Fabio Aru (Astana) may have dropped off the Tour de France podium to finish a disappointing fifth after a tough final week in the French Grand Tour, but all things considered, the 27-year-old Astana rider has plenty of reasons to be content with his July.
The winner of the 2015 Vuelta a España was slated to race the Giro d'Italia this May, but an injury sustained in April forced him to change his plans. He returned to competition just in time to finish fifth at the Critérium du Dauphiné and win the Italian national road championship, but his Grand Tour form was a big question mark heading into the Tour start in Düsseldorf. Although Aru says he and the team quietly had high hopes from the beginning, finishing with a stage victory and his first-ever Tour de France top five were at least some consolation for his tumble down the overall standings after he briefly wore yellow on stages 13 and 14.

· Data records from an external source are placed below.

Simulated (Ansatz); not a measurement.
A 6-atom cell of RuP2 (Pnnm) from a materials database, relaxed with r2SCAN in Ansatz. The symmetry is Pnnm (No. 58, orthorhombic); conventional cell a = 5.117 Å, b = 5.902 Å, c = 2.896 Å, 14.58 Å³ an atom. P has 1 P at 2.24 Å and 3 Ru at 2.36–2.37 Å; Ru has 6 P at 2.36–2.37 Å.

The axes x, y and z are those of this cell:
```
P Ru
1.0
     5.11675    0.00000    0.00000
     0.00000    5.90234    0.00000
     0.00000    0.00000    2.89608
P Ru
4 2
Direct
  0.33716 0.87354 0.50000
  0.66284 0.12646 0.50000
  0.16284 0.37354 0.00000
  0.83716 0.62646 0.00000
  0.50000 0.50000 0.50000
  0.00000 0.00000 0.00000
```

"We'd expected a lot at the start. But if we consider that I injured my knee on April 2, things look differently," Aru told La Gazzetta dello Sport after the Tour finished in Paris. "I've ended this Tour de France knowing that I can be up there with the best. My improvement compared to last year is impressive. I'm only 45 seconds off a podium place. Of course I can only congratulate whoever is ahead of me. They deserved to be on the podium for sure."
Aru's 2016 Tour de France campaign also saw him fade at the last, dropping from sixth to 13th overall on the final mountain stage, but his late struggles this time around were much less pronounced. He lost a whopping 17 minutes on stage 20 in 2016, compared to only three minutes across several tough stages – including a time trial in which he was always expected to ship time to Froome – this year.
"If I look at my race, I think my glass is half full, rather than half empty," he told La Gazzetta, though he acknowledged that his brief stint in yellow left him wanting more. "I'm angry because I'd hoped to fight on an equal footing in the final week to see how things ended."
His seventh career Grand Tour appearance – and fifth top 10 finish – will, if anything, provide Aru and Astana with more data to build on as he looks to continue his development in the top echelon of Grand Tour contenders.
"We've got to carefully analyse what happened calmly," Aru said. "I'll be back at the Tour as soon as possible, to do even better."
Before he begins preparing for 2018, however, Aru has more racing ahead this season. Though he has no post-Tour criteriums planned, he will attend a kermesse in Kazakhstan in August, with Froome and Movistar's Nairo Quintana also set to ride. From there, he is expected to face Froome once more at the Vuelta, a race Aru won just two years ago.